If Russia did so, “our allies would also attain freedom of action: if there is no treaty, no one has to observe it. . . . We think that with exception of the Bolsheviks, all Russian citizens will consider the basic thesis of yesterday’s note a correct one.”
The note caused a spontaneous explosion of popular indignation. The Rabochaya Gazeta wrote:
Petrograd reacts sensitively and nervously. Everywhere, at street meetings, in trams, passionate, heated disputes over the war take place. The caps and handkerchiefs stand for peace; the derbies and bonnets for war. In the working-class districts and in the barracks, the attitude towards the note is more being expressed against the politics of annexation.

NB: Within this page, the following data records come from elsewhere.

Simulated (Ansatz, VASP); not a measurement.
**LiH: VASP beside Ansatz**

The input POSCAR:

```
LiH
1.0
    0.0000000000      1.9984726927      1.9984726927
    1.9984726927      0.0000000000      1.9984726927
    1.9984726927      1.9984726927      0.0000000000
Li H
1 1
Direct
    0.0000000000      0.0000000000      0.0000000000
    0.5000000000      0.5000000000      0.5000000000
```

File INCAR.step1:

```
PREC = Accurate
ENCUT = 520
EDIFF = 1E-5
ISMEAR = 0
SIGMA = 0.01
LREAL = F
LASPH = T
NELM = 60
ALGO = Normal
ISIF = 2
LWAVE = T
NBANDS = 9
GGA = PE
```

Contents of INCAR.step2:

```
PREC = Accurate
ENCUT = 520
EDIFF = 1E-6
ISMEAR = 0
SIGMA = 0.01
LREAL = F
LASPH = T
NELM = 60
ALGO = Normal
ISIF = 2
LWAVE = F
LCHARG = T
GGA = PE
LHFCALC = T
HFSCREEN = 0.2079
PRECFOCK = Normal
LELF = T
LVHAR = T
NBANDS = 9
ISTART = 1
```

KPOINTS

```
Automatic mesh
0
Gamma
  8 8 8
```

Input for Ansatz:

Sukhanov, a Menshevik and perhaps the best reporter of the Russian Revolution, recalled vividly:
An immense crowd of workers, some of them armed, was moving towards the Nevsky from the Vyborg Side. There were also a lot of soldiers with them. The demonstrators were marching under the slogans: “Down with the Provisional Government!” “Down with Milyukov!” Tremendous excitement reigned generally in the working-class districts, the factories, and the barracks. Many factories were idle. Local meetings were taking place everywhere.
On the night of April 20, the Menshevik leaders of the Soviet asked the government to send a new note correcting the Milyukov one in a pacifist way, but in the end they accepted Kerensky’s Socialist Revolutionary position that it was enough to offer an “explanation” of the note.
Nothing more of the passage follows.